[Portrait] Tiphaine Bouglon, PhD student and lecturer in Law

What is your research about?

My thesis is about the concept of the open Internet, a way of thinking about access to online content that is network, platform and device proof.

In a world where most of our exchanges take place online, our communications are subject to regulation by states but are also governed by rules determined by a vast array of private actors. While it is crucial to restrict the circulation of certain content online (illegal content), we note that these actors arrogate powers to themselves that should be questioned and framed. In my thesis, I observe and question all these power relations between States, private actors and Internet users. I study the obstacles that stand between what Internet users can access online and what they want to access. In short, I question what is expected of the Internet and the digital tools we use. Is total openness, a totally uninhibited use desirable?

What are your current scientific activities?

A few months after the beginning of my thesis, I wrote an article published in the journal Lamy Droit de l'Immatériel. It is an adaptation of my Master 2 thesis, in which I am interested in the links between an obligation to decrypt a means of cryptology and the right not to contribute to one's own incrimination.

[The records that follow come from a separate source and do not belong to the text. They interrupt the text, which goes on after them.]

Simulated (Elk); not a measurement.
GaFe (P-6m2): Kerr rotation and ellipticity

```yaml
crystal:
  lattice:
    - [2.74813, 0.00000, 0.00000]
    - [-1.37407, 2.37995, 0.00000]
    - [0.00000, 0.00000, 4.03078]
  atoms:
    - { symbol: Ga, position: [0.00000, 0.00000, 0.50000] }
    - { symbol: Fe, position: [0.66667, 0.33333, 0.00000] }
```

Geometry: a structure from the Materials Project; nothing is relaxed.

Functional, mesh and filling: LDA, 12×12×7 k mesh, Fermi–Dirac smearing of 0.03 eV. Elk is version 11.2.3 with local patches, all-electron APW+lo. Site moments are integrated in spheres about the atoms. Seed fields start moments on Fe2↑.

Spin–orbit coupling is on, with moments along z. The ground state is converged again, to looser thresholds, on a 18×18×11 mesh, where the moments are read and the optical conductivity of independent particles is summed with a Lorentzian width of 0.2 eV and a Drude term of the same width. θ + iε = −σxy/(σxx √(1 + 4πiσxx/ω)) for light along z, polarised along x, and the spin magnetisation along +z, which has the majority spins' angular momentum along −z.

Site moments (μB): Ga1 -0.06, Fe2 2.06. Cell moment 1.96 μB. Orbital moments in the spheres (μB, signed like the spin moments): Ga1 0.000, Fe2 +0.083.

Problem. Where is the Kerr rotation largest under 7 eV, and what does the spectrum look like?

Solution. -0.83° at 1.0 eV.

In addition, from time to time I am asked by journalists to answer questions on current affairs concerning digital law, which has led to several contributions to press articles. For example :

Since then, I have made progress in my research and am currently preparing proposals for contributions to conferences on online harassment.

Why did you choose to work in academic research?

When I started law school, I had a naive, if noble, image of the lawyer defending lost causes, of the investigating judge pushing the limits of the criminal investigation. Over the years, I have come to understand that while much of legal practice is about the application of law, the law has to be developed beforehand. Law is not an exact science. It tries to provide concrete solutions to the problems raised by human activity. Every day, however, human activity raises new issues for the law. To shape positive law, research must first explore the continent of prospective law. What could be more exciting, then, than to think about the rules of tomorrow? It is in this noble, thorough, almost absolute work that I identify my vocation.

What advice would you give to students who want to do research?

Quickly identify the topics that interest you and, in my field, the legal gaps or difficulties that may exist in certain areas of the law.

I think it is also important to look beyond your subject and put it into a global societal context from the start: how will my subject advance humanity? It's not about getting a big head - on the contrary, it helps to keep in mind that you're not going to revolutionise the subject (although that's not out of the question either!) but to be part of a line of researchers and small advances that will, in the end, lead to a collective and ambitious result.

When Albert Einstein hypothesised the existence of gravitational waves in 1916, he did not have the means to prove it. However, the work he did at his level (not the least of which, it must be admitted) enabled the researchers of the following generations to continue the work, and finally, exactly one century later, to demonstrate the proof of their existence.

What object or image from your business best illustrates you?

My cat gets into a lot of mischief and is particularly potty when I'm working, but she's a real help every day!